Some time in the evening we awoke and got up, finding the sky clear, and the weather mild for the time of year. We found we had not stopped convenient to water, but on looking around a little we found water not far off sufficient for our needs. As we had no use for fire we built none, but made a meal on parched corn and beef, and quietly awaited the approach of night. The evening was spent in conversation, dwelling chiefly on our trip, past and prospective. We talked of things that had taken place, which, if we had them to do over again, we should do differently; of some fork of the road or cross-road, where, if we were only there again, we would take a different course. Sometimes we would imagine certain things to happen us, and decide in our minds what we should do, should the event actually transpire. Our minds seemed always occupied, either with thoughts and reflections on the journey, so far as completed, or with plans and expedients for the journey yet before us.
At dark our luggage was fitted up in readiness for starting out on the twelfth night of our travels, being the thirteenth night out. In a half hour's time we were on the road, wending our way northward. We found the road had improved under the day's sunshine, and we were enabled to make better progress than we had made on the previous night. On coming to a cross-road near midnight we stopped a few minutes to eat a little and consult as to the course to take, north or west. It was evident that, no matter which course we took, we should soon reach the first ranges of the Alleghany Mountains. As we had previously determined to travel in day-time across the ridges, gorges, valleys, and barren wastes of those mountains, we thought we would turn west and reverse, as soon as possible, the order of our times of sleep and travel, sleeping at night and traveling in day-time. We accordingly turned our faces to the west. By so doing we did not reach the mountains as soon as we should have done had we continued in the northward course.

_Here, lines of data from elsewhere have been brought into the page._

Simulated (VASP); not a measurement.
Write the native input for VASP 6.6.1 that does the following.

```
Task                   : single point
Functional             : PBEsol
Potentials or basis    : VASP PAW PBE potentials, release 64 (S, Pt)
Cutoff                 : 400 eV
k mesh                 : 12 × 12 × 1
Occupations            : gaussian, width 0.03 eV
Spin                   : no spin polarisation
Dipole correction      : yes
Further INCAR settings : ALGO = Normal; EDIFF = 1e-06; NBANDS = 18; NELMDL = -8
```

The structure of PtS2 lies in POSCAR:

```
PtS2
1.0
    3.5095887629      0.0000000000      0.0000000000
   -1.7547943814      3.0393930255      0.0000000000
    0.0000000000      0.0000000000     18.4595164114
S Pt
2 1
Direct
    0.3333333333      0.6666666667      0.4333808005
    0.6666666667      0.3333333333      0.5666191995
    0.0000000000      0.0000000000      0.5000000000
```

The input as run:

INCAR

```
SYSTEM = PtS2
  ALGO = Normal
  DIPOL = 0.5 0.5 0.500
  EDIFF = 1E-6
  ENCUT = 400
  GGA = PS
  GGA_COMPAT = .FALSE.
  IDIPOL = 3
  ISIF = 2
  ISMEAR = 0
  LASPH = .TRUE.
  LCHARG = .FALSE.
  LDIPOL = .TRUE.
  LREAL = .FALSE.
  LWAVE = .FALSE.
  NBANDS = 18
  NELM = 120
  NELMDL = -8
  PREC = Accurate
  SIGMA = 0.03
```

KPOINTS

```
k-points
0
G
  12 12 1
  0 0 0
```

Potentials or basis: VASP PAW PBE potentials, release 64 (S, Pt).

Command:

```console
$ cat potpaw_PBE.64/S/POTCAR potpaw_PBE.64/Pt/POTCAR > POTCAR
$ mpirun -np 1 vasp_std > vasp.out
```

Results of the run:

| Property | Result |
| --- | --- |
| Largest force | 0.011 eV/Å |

We spent another night and day, March 3, 1864, in the valley between the Blue Ridge and Alleghany Mountains. Nothing deserving of particular notice transpired during that day. An hour or more before day, on the early morning of March 4th, we came to a considerable stream, washing the base of one of the principal ridges of the Alleghanies. We had been traveling the greater part of the night over a very rough and hilly road, and were getting tired and sleepy. As we expected to begin traveling in day-time over the mountains on the day then approaching, in accordance with our previous programme, we determined not to cross the stream that night, or morning rather, and followed the road back a short distance to where the woods bordered it on the south. We then left the road and entered the woods, going in a south-east course a little more than a half mile. In a spot surrounded by small trees and bushes, where the surface of the ground was covered with rock large and small, we halted for the day, March 4th. We cleared the rocks from a small space, sufficiently large for our bed. We then made it and went to rest for a few hours.
CHAPTER IV.
AWAKENED—WATCHING IN AMBUSH—AVERILL'S CAVALRY—WOMAN MAKING SUGAR—WE SEE MEN DRESSED IN BLUE—DECEIVING THE WOMAN—CHANGE OF BASE—MISLEADING PURSUERS—WE EAT LAST OF OUR SUPPLIES—START OUT IN DAY-TIME IN ACCORDANCE WITH AGREEMENT—OUR DISCOVERY—OUR PURSUIT—OUR FLIGHT—TRIPPE FAILS—HE FALLS BY THE WAY—REBELS THREATEN—OUR SPEED OUR SAFETY—TRIPPE'S PROBABLE FATE.
Near nine o'clock, A. M., March 4th, we were awakened by the rumbling noise of a wagon running over a rough and stony road not far to the east of us. We supposed this road intersected the one we had been traveling during the night, but we had not noticed the point of intersection. On finding we were near a road upon which persons would be passing during the day Smith cautiously ventured in the direction of the road to a cluster of cedar bushes, from which, while concealed from observation, he could see any one passing. Soon another wagon was heard coming down the road. Smith watched in the bushes until the wagon passed, when he returned to us, reporting that the wagon was a common army wagon, and that the driver had on a blue overcoat. "Can it be," said Smith, "that Averill's cavalry are on a raid through here?" As we knew the Confederates wore blue coats whenever they got possession of them we did not comfort ourselves with the hope that Union troopers were in the vicinity. We rather concluded there was a squad of Confederate military in the neighborhood, and thought best to look about us a little.
Smith, having been out east of us and taken a survey of the road and adjacent woods, thought he would take a look to the south and south-west of us. Keeping under cover of the brush as much as possible, he went out south of us, intending to be gone only a few minutes. Fully a half hour passed and Smith had not returned, and, finally, we suspected something wrong, and quietly, though quickly, folded our blankets and got ready for a "skedaddle." We did not, however, intend changing our location before Smith returned, or until it was certain he would not return at all, unless somebody else came upon us in our present retreat. We had but a few minutes to wait before we saw Smith approach from the south in a brisk, though cautious walk.
"What does this mean?" asked Smith, on noticing we had torn up camp, and were looking as though we were about ready to fly.
"It means that we had given you up as lost or captured," answered Trippe.